"Carbon emission trading," a scheme that allows market forces to reduce carbon dioxide emissions and tackle climate change, has drawn world-wide attention in recent years.
Many people hope such a scheme, which works through market mechanism, could effectively promote the development of a low carbon economy and hence solve the climate crisis we humans are facing today.
The emissions of greenhouse gases, including carbon dioxide, are not tradable goods as a matter of course. However, the U.N. Framework Convention on Climate Change (UNFCCC) signed in 1992 and the Kyoto Protocol adopted in 1997 provided legal prerequisite for the trading of carbon emissions.
The protocol introduced three flexible mechanisms for the developed countries to reach their emission reduction targets, namely, emissions trading, clean development and joint implementation mechanisms.
According to the UNFCCC and the protocol, the developed countries and developing countries shoulder "common but differentiated responsibilities" for climate change.

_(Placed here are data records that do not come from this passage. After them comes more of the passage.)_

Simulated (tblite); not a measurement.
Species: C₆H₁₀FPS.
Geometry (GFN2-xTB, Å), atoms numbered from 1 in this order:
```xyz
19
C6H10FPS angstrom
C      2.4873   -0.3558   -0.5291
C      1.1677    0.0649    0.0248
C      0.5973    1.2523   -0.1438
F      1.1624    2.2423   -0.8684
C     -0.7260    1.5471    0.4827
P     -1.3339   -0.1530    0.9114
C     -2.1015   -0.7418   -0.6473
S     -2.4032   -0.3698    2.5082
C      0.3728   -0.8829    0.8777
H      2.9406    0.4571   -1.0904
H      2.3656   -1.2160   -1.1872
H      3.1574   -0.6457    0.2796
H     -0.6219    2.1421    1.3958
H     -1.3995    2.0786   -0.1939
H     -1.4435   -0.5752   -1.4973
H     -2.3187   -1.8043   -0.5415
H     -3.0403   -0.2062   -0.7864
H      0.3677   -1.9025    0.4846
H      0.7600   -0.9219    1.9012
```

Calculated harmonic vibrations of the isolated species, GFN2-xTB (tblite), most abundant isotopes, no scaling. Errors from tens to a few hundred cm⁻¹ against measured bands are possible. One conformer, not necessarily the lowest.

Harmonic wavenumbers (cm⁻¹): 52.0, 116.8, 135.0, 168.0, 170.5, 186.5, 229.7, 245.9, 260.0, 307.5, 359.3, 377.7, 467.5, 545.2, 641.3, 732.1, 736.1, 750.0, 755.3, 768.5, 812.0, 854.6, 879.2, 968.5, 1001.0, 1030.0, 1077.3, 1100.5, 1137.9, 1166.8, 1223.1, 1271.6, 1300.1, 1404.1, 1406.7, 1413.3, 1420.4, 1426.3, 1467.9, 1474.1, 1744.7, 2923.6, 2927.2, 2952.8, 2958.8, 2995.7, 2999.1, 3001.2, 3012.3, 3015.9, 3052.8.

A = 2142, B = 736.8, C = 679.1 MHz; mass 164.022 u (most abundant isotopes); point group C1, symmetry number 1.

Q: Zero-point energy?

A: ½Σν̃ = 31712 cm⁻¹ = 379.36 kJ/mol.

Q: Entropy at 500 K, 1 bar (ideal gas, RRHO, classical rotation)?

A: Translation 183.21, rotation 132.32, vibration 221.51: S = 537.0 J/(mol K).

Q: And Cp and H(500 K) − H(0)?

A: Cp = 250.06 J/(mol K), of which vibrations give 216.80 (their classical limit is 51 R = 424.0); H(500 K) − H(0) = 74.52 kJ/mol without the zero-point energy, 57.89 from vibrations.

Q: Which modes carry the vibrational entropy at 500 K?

Under the convention and the protocol, developed countries would reduce their collective greenhouse emissions by 5.2 percent from 1990 levels during the first five-year commitment period 2008-2012.
Some developed countries, therefore, are setting a cap on total allowable carbon emissions, which means the carbon emission rights become scarce and hence a valuable asset.
Carbon trading could be carried out between different countries around the world as well as between various enterprises within a country, with an ultimate goal of controlling total carbon emissions and dealing with climate change.
Under such a scheme, an enterprise that intends to exceed the limits or "caps" set by the government may buy emissions credits from entities that are likely not to exceed the limits.
The mechanism has at least two effects, namely, serving as an incentive for enterprises as more emissions entail additional costs and less emissions mean extra profits, and helping curb the total emissions of carbon dioxide.
After the Kyoto Protocol came into force in 2005, global carbon trading has grown exponentially.
According to statistics from the International Emissions Trading Association (IETA), the market value of world's carbon trading reached 126.35 billion U.S. dollars in 2008, up 100.6 percent from 2007.
There are now more than 20 platforms for trading carbon in the world, with two main trade targets, namely, carbon emissions quota and related financial derivatives, and emission mitigation projects.
Major carbon trading markets in the world include EU Greenhouse Gas Emission Trading System (EU-ETS), UK Emissions Trading Group(ETG), Chicago Climate Exchange (CCX), and the New South Wales Greenhouse Gas Reduction Scheme.
The EU-ETS, which commenced operation in January 2005, is the largest greenhouse gas emissions trading scheme in the world. It implements a mandatory "cap and trade" system in 27 EU member countries.
Some 2.8 billion tons of carbon dioxide were traded in the EU-ETS in 2008, accounting for nearly 60 percent of the world's total, compared to 94 million tons in 2005.
The CCX, created in 2003, is the world's first voluntary carbon credit market, whose market size reached 100 million U.S. dollars in 2008.
A PROMISING PROSPECT
Carbon trading is a financial activity that correlates closely with the real economy.
Through such a trading scheme, financial capital could go directly or indirectly into enterprises or projects to promote technological innovation, and company transformation and upgrading, which could ultimately reduce countries' reliance on fossil fuel and lower greenhouse gas emissions.
The World Bank predicted that global carbon trading could reach150 billion dollars in 2012. The New Energy Finance, a Britain-based research firm, said in a June report that the world's carbon trading market could reach 3.5 trillion U.S. dollars by 2020.
Countries around the world are all making active efforts to setup and improve carbon emission markets in a bid to gain a leading position in the sector.
The EU-ETS aims to further tighten emission targets and increase carbon emissions trading in the third phase, which runs from 2012 to 2020. The United States is planning for a federal carbon trading market. Australia, Canada and Japan are also working on setting up policy frameworks, which would pave the way for their domestic carbon emission markets.
China is also expected to start real emissions-trading businesses in 2010, said Gao Zhengqi, general manager of the Tianjin Climate Exchange, China's first national emission trading marketplace.